Nice analogy, or would that be a metaphor? No difference. It makes sense! Makes real good sense! Thanks!


Quote from makosgu:

TR, ignore the masses who will condemn you for they cannot logically tell you where you have a fallacy. The bull market comment made to you earlier is irrelevant. On occasion, for giggles and what have you, I run a slight slant on what you are now beginning to realize. You and I are talking about the entire market of stocks available to trade (ie. thousands and thousands). But do you know why this is working? The "most active" part is telling you something in that it is identifying those that have an unusual amount of volume. If you check the charts, you will see it. However, you can get into a very interesting paradigm shift by just using price as a percentage. By using relative pricing, you can alot the same amount of capital to each asset. 100K, 20K per asset (ie. top 5 gainers), and then manage your swapping as you watch them run. NOW, here's the slant. If you realtime stream the top gainers much like the nasdaq heat map, you can explicitly see when names swap in and out of this leader board. Invariably, the question arises as to when do you take action? My action is when a new asset's gain surpasses the #5 gainer to simultaneously become the NEW #5 gainer, hence relative price charting. As an illustration, it is like watching the leader board at your favorite nascar race. The leader board at a race changes/shifts periodically. A car (ie. asset) makes its way through the pack all the while having a position (ie. relative price or percent gain/loss) that is monitorable. When a car passes a higher ranking car on the leader board, it simultaneously assumes the new higher rank/position. Conversely, if it is passed by a lower rank car, it loses it's rank.

With any given tradeable market with a significant number of assets, we can do the same exact thing. Every asset is a car that is fighting for position and ultimately YOUR capital. It only makes common sense to be investing your capital in vehicles that are performing which incidently, will be the top ranked cars at all times. As a result, my only job is to be CONTINUALLY monitoring the assets, and swaping out asset vehicles as their rank moves them in and out of the leader board. For me, the starting line is the opening bell (ie. all assets have 0% change in price). This way, I do away with gaps and other phenomenons. As the market unfolds some go negative some go positive. Essentially, it is the gun firing for all assets to make a full out sprint. Unlike in horse racing where you can't change the horse you have chosen to win, I have shifted the paradigm so that I choose the horse that is currently leading the race. At any point in time along the race, should there be a change of leaders, then I swap horses for the newly leading horse.

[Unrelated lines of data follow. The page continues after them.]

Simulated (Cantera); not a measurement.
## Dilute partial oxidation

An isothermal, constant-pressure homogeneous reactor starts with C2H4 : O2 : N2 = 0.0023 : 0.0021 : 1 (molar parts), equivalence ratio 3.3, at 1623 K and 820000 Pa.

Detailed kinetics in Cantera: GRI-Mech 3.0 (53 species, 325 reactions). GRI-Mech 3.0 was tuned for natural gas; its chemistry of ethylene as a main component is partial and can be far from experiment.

What it all boils down to is that out of thousands of stock, there is going to be at least one top gun on every single day. Whether you look at the top 1 or the top 5 or the top 10, the point is that all will have performed. With this paradigm, there is no guesswork nor betting. You are just riding shotgun with the leaders. When they stop leading the pack, you stop riding shotgun with them and swap into the new leading vehicle at the exact moment that the change occurs. Nothing in trading prevents us from changing our pick. So why not exercise this. As a result, you are keeping on the tail right side of the winners... Think about this. I'm pretty sure you'll "get it". One day, one of those hedgies will figure it out. No mathematical quant model will tell them this because it has nothing to do with betting or edges. If they took a stochastic interest rate model and graphed a few thousand simulated paths, I would then ask them which one of those paths would they get the highest return? Comparatively, every asset is a realtime simulation path. Choosing the winning path is easy. Most second guess the change for all the usual psychological trading issues. Perhaps this all sounds like fluff. Just tack this post on the wall for later...

Regards,
MAK
 
Quote from traderich:

here is a simple yet profitable trading method I have been using for several months:
... [snip]
This is just a plain and simple method that has been working. It's not earth shattering. I average about $225 profit per day.
all that x#@%& for $225 ?!?!?
 
this is a nice method

one filter might be to look at short interest.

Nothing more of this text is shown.